96.       As for wider considerations of the balance of convenience (or balance of justice) the Judge
was firmly of the view that these weighed decisively in favour of granting the injunctions
sought. The Judge is criticised for failing to address the submission made by the EBS to
the effect that it would be wrong to require the EBS to continue to deal with the Agent, in
circumstances where serious (and, on the EBS’ case, unfounded) allegations had been
made by the Agent. The decision of the High Court (Laffoy J) in Relax Food Corporation
Page 27 ⇓
Limited v Brown Thomas & Company [2009] IEHC 181 was relied on in support of this
argument.
97.       I do not think that the Judge overlooked this argument. It is addressed, in substance, in
para 16 of his judgment where he observed that there was no evidence or suggestion that
the Agent was not operating (and/or would not continue to operate) the branches as
successfully as before and where he also observed that the termination notice had
mandated the Agent to continue to operate the businesses during the termination period.
In making that latter observation, the Judge clearly had in mind the fact that clause 17 of
the Tied Agency Agreements gave the EBS the option of terminating under clause 15.2(b)
with immediate effect (subject to the payment of compensation). That option had not
been exercised, thus indicating, in a very concrete way, that the EBS was content to
continue to deal with the Agent during the 12 months’ notice period.

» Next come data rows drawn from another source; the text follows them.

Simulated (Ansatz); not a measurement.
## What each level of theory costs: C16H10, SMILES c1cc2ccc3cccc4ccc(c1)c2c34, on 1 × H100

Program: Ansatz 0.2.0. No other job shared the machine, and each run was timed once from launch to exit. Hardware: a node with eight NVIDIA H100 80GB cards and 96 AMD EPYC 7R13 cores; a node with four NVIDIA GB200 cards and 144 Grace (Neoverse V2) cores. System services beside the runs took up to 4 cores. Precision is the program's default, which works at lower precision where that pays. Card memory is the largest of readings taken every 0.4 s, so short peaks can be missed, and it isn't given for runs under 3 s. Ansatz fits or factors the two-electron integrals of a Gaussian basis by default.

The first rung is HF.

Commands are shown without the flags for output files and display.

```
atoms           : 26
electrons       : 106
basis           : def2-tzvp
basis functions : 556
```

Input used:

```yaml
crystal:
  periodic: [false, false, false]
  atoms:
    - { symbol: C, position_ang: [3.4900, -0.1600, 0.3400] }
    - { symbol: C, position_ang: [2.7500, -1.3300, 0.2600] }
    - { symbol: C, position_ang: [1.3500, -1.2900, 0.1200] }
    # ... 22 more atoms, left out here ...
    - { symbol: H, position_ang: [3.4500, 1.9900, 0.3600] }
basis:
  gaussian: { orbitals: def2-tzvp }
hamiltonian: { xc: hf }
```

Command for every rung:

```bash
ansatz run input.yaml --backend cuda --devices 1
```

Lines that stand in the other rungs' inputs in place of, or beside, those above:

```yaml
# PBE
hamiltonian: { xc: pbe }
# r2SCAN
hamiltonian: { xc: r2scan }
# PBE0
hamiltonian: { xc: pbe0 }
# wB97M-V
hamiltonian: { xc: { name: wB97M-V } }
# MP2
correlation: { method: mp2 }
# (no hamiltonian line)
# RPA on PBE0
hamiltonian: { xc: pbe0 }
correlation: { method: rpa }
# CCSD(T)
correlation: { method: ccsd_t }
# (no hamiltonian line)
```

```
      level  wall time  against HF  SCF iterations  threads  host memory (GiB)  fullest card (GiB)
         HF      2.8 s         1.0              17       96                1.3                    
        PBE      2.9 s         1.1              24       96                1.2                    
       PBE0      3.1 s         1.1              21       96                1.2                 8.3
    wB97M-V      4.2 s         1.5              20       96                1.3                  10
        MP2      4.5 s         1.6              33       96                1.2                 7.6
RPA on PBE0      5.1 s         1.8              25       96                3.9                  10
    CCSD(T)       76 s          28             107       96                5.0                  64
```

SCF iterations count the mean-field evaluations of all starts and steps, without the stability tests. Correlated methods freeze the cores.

98.       Relax Food Corporation must be understood by reference to its particular facts, which (so
far as relevant) were that the plaintiff’s concession traded from the department store
operated by the defendant and operated check-by-jowl with the defendant’s own trading
operations on the third floor of that store. (The fact that the concession agreement had
only 11 months to run was also a significant factor in the decision to refuse the
injunction.)
99.       While the EBS was entitled to have this argument considered, as I read his judgment it
was in fact considered by the Judge and rejected by him. I see no basis for taking a
different view. The evidence was that, in the period while the Agent’s complaints were
being investigated by AIB Group Internal Audit, the relationship between the EBS and the
Agent was managed professionally, and no issues arose. That was the position during the
termination period (and, as already noted, the EBS could have elected to pay
compensation in lieu of notice but did not) and, as Mr Gardiner fairly acknowledged before
this Court, in the period of approximately 9 months between the High Court Judgment
and the hearing before this Court no issue had arisen either.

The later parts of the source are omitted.